Union bill would block city bankruptcies

MAY 25, 2010

By KATY GRIMES

A union-backed Assembly bill, authored by Assemblyman Tony Mendoza, D-Artesia, would potentially prevent financially destitute California cities from filing for federal bankruptcy protection under Chapter 9 of the bankruptcy code.

Mendoza’s bill would give the California Debt and Investment Advisory Commission, a state agency, the ability to deny any municipal bankruptcy filing, instead of allowing the city (or municipality) in question to make the decision. Intruding further into local politics, the commission could make the city keep all labor contracts in tact, as a condition of a bankruptcy filing, virtually nullifying the need for bankruptcy.

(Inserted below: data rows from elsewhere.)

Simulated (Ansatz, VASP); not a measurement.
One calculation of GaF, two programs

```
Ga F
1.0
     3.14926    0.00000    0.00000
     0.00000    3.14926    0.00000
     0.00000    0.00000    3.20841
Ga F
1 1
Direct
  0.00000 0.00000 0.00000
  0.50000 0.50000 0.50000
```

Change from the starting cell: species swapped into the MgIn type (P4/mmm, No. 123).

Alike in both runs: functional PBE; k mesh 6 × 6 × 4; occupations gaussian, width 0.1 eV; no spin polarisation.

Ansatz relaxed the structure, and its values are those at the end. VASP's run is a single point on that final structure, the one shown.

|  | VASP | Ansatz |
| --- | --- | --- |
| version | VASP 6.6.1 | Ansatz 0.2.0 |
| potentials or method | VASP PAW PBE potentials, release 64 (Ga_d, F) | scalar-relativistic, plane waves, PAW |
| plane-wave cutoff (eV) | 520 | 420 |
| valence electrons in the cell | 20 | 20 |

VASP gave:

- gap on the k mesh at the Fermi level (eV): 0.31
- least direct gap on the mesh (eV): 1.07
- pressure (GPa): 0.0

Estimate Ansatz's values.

AB155 was heard in the Senate Committee on Appropriations Monday, but the committee referred AB155 to its suspense file.

AB155 was approved by the Senate Local Government Committee last month, but local governments and local government groups strongly oppose the measure. Opposition to the bill is not only fiscal in nature, it appears to be centered on the state deferring to unelected, union represented state employees to make decisions for California’s cities. This blatant conflict of interest appears not to matter to union-backed Democrats in the Legislature.

As telling as the bill’s union backers, so are the opponents of the bill, including the cities of Napa, San Bernardino, Sacramento, San Diego, Long Beach, West Hollywood, San Jose, Mammoth, Lake Forest, Berkeley, Salinas, as well as many of the state’s counties including Monterey and Riverside counties. Each of the cities and counties represented at the committee hearing expressed vehement opposition to the overreaching control by the state.

The California Chamber of Commerce and the Howard Jarvis Taxpayers Association (HJTA) were present in opposition as well, as was the Urban Counties Caucus, the State Association of Counties, the Regional Council of Rural Counties and the League of California Cities.

HJTA’s President, Jon Coupal recently expressed taxpayer opposition to AB155: “Bargaining with yourself works out well, right up until the point when the private sector can no longer afford these extravagant demands. Then your government benefactors become your enemies.”

Ballotpedia lists AB155 author Mendoza’s contributors as the California State Council of Service Employees, California Teachers Association, California State Council of Laborers, the California Association of Realtors, and the Southwestern Regional Council of Carpenters.